Most students choose a college based in large part on what it’s going to cost them. So when the federal government started collecting and publishing average net prices by income group at individual institutions, consumer-information advocates cheered. People would be able to see which colleges were most affordable for families like theirs.
But as my colleague Soo Oh and I report here, the numbers don’t actually allow for good comparisons when it comes to wealthy colleges with generous need-based aid.
Those colleges tend to look at income in two ways that can produce very different numbers for the same family. And in reporting net-price data to the government, institutions are not all categorizing students in the same way. Some put them into income groups using the federal measure of income, while others use the institutional figure. So what looks like an apples-to-apples comparison of colleges’ affordability really isn’t. Read more about that here.
Now that the data exist, however, they cry out for such comparisons. One question that has emerged is how low-income students can possibly pay as much as they appear to be at some elite colleges. But the confusion about who goes in which category isn’t the only problem with the government’s net-price-by-income data. The averages by income group are based only on first-time, full-time freshmen who receive federal financial aid—grants, loans, or Work-Study. For public colleges, only in-state students are counted.
At many colleges, all of that provides a good representation of what students actually pay, at least for those who come in as freshmen and enroll full time.
But for elite colleges, the averages are less reliable. Smaller shares of students there receive federal aid, in part because many of them are from wealthy families. But others who might not get a cent of federal aid the colleges still consider needy. Even if those students get big price breaks from their institutions, they won’t show up in the data.
Now the averages should pull in most of the elite colleges’ low-income students, because they would qualify for federal Pell Grants. The data would not, however, include low-income international students who are getting institutional but not federal aid.
At higher income levels, the data are much less comprehensive. The only federal financial aid higher-income students usually get is student loans. Some wealthy colleges include loans in students’ financial-aid packages, but others don’t. Some students borrow; many do not. That means only a fraction of higher-income students are represented in the published net prices, which may or may not match the actual averages.
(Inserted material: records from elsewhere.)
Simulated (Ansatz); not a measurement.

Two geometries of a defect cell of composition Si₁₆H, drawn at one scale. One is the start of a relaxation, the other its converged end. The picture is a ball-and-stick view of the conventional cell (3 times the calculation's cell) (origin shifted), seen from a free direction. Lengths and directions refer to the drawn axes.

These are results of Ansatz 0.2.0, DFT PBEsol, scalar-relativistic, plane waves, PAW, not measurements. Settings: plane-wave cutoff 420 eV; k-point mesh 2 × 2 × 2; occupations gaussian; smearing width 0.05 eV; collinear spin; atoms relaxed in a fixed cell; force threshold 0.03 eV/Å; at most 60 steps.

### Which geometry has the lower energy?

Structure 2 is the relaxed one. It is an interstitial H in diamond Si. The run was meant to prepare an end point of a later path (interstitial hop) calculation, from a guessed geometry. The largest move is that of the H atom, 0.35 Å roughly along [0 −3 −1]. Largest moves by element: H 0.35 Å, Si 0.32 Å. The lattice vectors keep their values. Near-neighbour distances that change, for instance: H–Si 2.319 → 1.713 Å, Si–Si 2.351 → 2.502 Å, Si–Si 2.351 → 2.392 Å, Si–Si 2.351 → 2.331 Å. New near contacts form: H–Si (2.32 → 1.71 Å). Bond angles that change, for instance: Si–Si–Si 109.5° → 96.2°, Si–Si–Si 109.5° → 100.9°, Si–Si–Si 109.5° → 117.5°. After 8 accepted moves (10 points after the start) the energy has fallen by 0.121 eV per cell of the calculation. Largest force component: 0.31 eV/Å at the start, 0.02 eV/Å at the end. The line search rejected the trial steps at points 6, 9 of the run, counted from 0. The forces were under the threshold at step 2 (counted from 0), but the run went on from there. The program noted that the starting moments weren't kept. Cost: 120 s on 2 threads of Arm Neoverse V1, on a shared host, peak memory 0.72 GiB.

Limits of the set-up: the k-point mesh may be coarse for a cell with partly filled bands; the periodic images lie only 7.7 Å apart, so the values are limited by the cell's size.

So what proportion of elite colleges’ student bodies are the government’s average prices based on? In other words, what share of students receive some form of federal financial aid?
The Chronicle calculated the percentage of first-time, full-time freshmen whose net prices count toward the government averages at each institution in the Top 25 Liberal-Arts Colleges and the Top 25 National Universities, as ranked by U.S. News & World Report (minus the military-service academies). Of the group, Grinnell College had the largest share of its freshman class represented: 62 percent. The share was smallest at Princeton University: 16 percent. When we averaged the percentages of all the colleges, it came to about 40 percent.
So even if all elite colleges categorized students into income groups in the same way, the government’s net-price data still wouldn’t give us a very good sense of what most of their students are paying.